Phh Corp (PHH) Shares Are Way Too Cheap For Emanuel Friedman

Page 6 of 8 – SEC Filing
ITEM 1.  SECURITY AND ISSUER
This Amendment No. 1 to the statement on Schedule 13D (“Amendment No. 1”) amends the Schedule 13D originally filed by the undersigned (the “Reporting Persons”) on March 9, 2017 (the “Original Schedule 13D”) regarding the common stock, par value $0.01 per share (the “Common Stock”), of PHH Corporation, a Maryland corporation (the “Issuer”).  The address of the Issuer’s principal executive offices is 3000 Leadenhall Road, Mt. Laurel, New Jersey 08054.
Except as specifically provided herein, this Amendment No. 1 does not modify any of the information previously reported on the Original Schedule 13D.  Capitalized terms used but not otherwise defined in this Amendment No. 1 shall have the meanings ascribed to them in the Original Schedule 13D.
ITEM 3.  SOURCE AND AMOUNT OF FUNDS OR OTHER CONSIDERATION
Item 3 of the Original Schedule 13D is hereby amended to reflect the fact that, between the filing of the Original Schedule 13D on March 9, 2017 and the filing of this Amendment No. 1, the Reporting Persons acquired beneficial ownership over an additional 803,329 shares of Common Stock (together with all shares of the Issuer’s Common Stock over which the Reporting Persons have beneficial ownership, the “Subject Shares”).

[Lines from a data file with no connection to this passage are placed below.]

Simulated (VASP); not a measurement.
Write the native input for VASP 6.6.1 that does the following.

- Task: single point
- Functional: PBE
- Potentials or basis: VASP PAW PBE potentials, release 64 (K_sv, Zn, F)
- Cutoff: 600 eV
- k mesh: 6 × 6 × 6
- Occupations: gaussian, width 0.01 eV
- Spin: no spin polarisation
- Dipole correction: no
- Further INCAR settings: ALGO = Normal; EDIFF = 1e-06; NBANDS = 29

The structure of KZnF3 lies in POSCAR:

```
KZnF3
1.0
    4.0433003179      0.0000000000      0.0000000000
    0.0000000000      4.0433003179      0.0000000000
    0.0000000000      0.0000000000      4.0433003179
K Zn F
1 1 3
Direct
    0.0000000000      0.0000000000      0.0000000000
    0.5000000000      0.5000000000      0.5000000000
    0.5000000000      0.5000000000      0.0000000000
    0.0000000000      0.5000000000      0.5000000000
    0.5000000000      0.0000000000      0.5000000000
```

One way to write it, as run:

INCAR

The 803,329 shares of Common Stock over which the Reporting Persons acquired beneficial ownership since the date of the filing of the Original Schedule 13D were acquired by or on behalf of the Debt Fund using investment capital which may, at any given time, include margin loans made by brokerage firms in the ordinary course of business.  The aggregate consideration paid for the additional 803,329 shares of Common Stock, including brokerage commissions, was approximately $10,288,544.
ITEM 5.  INTEREST IN SECURITIES OF THE ISSUER
(a) and (b)
The aggregate percentage of the outstanding shares of Common Stock reported as beneficially owned by each Reporting Person is based upon the 53,612,270 shares of Common Stock outstanding as of March 10, 2017, as disclosed in the Issuer’s Preliminary Proxy Statement filed on Schedule 14A with the U.S. Securities and Exchange Commission on March 15, 2017.
The Debt Fund beneficially owns, and has the shared power to vote or direct the vote of, and the shared power to dispose or direct the disposition of, 5,292,329 such shares of Common Stock, representing 9.9% of the outstanding shares of Common Stock.  EJF Debt Opportunities GP, LLC, as the general partner of the Debt Fund, beneficially owns, and has the shared power to vote or direct the vote of, and the shared power to dispose or direct the disposition of, 5,292,329 such shares of Common Stock, representing 9.9% of the outstanding shares of Common Stock.
EJF, as an investment manager managing the Debt Fund through EJF Debt Opportunities GP, LLC, a general partnership of which it is the sole member, beneficially owns and has the shared power to vote or direct the vote of, and the shared power to dispose or direct the disposition of, the Subject Shares, representing 9.9% of the outstanding shares of Common Stock.  By virtue of Emanuel J. Friedman’s position as the controlling member of EJF, Emanuel J. Friedman beneficially owns, and has the shared power to vote or direct the vote of, and the shared power to dispose or direct the disposition of, the Subject Shares, representing 9.9% of the outstanding shares of Common Stock.
Neither the filing of this Amendment No. 1 to the Original Schedule 13D nor any of its contents shall be deemed to constitute an admission by any Reporting Person that they constitute a “group” for purposes of Section 13(d) of the Securities Exchange Act of 1934, as amended, or for any other purpose, and the Reporting Persons expressly disclaim status as a “group” for purposes of this Amendment No. 1 to the Original Schedule 13D.
(c)
Schedule I hereto, which is incorporated by reference into this Item 5(c) as if restated in full herein, describes, to the extent not previously disclosed in the Original Schedule 13D, all of the transactions in shares of Common Stock beneficially owned by the Reporting Persons acquired or sold during the past sixty (60) days.
(d)
No other person is known to the Reporting Persons to have the right to receive or the power to direct the receipt of dividends from, or the proceeds from the sale of, the Subject Shares.
(e)
Not applicable.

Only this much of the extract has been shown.